1920s · 3/4 · Alfred Hitchcock · Mystery · Review

The Lodger

Image result for the lodger poster 1927

#19 in my Ranking of Alfred Hitchcock’s films.

The opening few minutes of this film are such a marked contrast to Hitchcock’s first film and bear incredibly obvious German influences. The Pleasure Garden showed some skill from a young director, but The Lodger announced a real talent of strong skill. The rest of the movie doesn’t bear this influence as strongly, but it’s still a handsomely filmed and intelligently built thriller.
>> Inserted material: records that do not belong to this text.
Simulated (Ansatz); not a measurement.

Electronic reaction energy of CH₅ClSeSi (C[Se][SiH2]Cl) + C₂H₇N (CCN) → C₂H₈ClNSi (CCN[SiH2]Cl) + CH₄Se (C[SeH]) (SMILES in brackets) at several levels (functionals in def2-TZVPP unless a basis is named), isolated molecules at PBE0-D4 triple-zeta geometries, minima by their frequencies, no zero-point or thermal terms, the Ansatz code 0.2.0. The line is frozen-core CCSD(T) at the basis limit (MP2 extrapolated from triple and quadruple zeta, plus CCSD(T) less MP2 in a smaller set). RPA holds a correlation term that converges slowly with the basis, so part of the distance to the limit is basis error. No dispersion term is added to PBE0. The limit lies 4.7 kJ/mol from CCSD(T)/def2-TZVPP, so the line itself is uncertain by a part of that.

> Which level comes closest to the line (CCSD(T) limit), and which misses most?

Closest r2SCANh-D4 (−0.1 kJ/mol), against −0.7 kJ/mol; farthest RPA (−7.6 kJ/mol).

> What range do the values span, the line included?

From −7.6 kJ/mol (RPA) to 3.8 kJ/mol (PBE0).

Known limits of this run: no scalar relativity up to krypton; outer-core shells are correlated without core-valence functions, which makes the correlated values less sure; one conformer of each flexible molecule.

There are a string of killings going on in London. They all target young blond women, and the blonds of the city are finding ways to hide their hair color, even going as far as deciding to not peroxide their hair anymore. This is all conveyed in a wildly dynamic montage of flashing lights, faces, and interpretive cuts. It’s a really exciting way to start a movie.

After this expressive start, the movie settles its stylistic tropes into a more recognizable form with the introduction of our main characters. There’s a landlady, her husband, and her daughter, Daisy, a blonde who wears dresses in a display room for work. There’s also the girl’s beau, Joe, a policeman, whom Daisy treats playfully shabbily, but there’s affection that goes both way for sure. Into this mix comes the titular lodger. He shows up on the house’s doorstep wearing the same clothes and distinctive half-covered face that the only witness of the murders has described. Suspicion falls on him immediately, but his inability to even look at pictures of blonde women that line his rented room allays some fears.

However, the audience knows the truth. There’s no way that this guy could be introduced with such blatant visual ties to the killer and no other possible suspect in sight unless he is the killer. Unless…the whole movie is a red herring, which is impossible, right?

Anyway, what makes the movie work is the balance of knowledge that the audience is sure it knows, what Joe the police man thinks he knows and the conclusions he comes to, and the people’s fears of facing the lodger. It’s a balance of information that Hitchcock well mastered in service of tension for decades, and this is his first example of having serious understanding and control of the concept. Several times through the film, I reversed my thinking on the lodger’s guilt, and even in the end, with the final reveal about the lodger’s sister, I’m not sure how much I believe his innocence. We get visual representation of the events he describes, which lends credence to the telling with audiences, but it’s still just his word. He could be out looking for the real killer only to have the police catch the killer before the lodger could find him, or he could have used the catching of an innocent man in an environment ripe for quick conclusions, to get himself an escape.

Well acted, inventively filmed, and with very good art direction including a wonderful set for the house and great use of London in general, The Lodger represents an early success and an overall entertaining little movie from a future master of suspense.